Posted by rjagilbert on December 17, 2018 at 8:35 PM

I should point out, before I am accused of “re-writing God’s Word”, that Job is one of the most controversial books of the Old Testament. Biblical scholars may argue that it is an ancient piece of literature originating somewhere in the Middle East, but the style of literature is spot-on with the Classical Greek style of written dialogues and tragic plays.


Job is also one sun-pulling chariot away from several other books that have since been removed from Judeo-Christian canon due to being obviously fictional in their description of God and the Heavens. The god of Job is clearly contrived to serve as a “god in the machine”—a common mechanism also found in Classical Greek literature. Despite this obvious mechanism, many readers have used this description to serve as their own vision of what God looks like (and, consequently, what God is limited to in terms of space, time, and presence).

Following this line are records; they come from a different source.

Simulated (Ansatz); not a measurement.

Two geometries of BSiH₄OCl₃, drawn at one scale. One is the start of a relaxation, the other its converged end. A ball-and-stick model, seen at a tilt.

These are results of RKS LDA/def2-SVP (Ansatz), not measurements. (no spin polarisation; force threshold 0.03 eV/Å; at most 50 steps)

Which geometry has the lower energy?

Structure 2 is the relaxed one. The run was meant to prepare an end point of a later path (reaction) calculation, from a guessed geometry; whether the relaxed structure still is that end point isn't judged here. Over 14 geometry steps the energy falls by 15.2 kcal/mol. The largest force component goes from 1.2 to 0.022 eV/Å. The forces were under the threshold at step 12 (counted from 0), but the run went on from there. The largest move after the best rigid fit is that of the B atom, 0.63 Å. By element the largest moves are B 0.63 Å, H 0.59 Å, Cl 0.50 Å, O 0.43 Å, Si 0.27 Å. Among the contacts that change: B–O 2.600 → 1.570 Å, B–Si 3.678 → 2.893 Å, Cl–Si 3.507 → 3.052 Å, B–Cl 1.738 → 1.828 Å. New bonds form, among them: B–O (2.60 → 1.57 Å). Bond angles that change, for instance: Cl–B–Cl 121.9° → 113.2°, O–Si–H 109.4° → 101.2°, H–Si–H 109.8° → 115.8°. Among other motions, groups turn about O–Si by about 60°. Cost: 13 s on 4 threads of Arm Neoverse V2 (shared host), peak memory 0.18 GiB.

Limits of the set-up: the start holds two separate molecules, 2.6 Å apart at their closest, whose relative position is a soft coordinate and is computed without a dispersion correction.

That being said, I have spent a great many years arguing the point of Job to fellow Christians who claim to have read it, but very obviously show their lack of understanding. For that purpose, I have re-written the ending with a more concise description of the truth.


* * *

Up in Heaven, “Jehovah” listened intently to Job’s words of praise. At last, he turned to Satan, who had been sitting beside him, and handed him twenty bucks. “Okay,” he said, “the bet’s off. You win.”


Satan replied, “But Job has not cursed your name. Through all of this, he continues to praise you.”


Old Jove repeated some of the praises Job had said about him “Suspending the Earth over nothing? Marking out the horizon on the face of the waters?” He shook his head. “He is praising the Creator of the Universe, and…that is not me.” Seeing Satan raise an eyebrow, the Zeus wanna-be explained, “To be honest, I’m just another petty demon-god up here on Mt. Olympus putting on a show to try to get people to worship me.”


“A lot of good that did you,” Satan said, pointing to Eliphaz and his three friends. “These guys are now afraid of you. They think you’re just a god who punishes everybody who makes you mad.”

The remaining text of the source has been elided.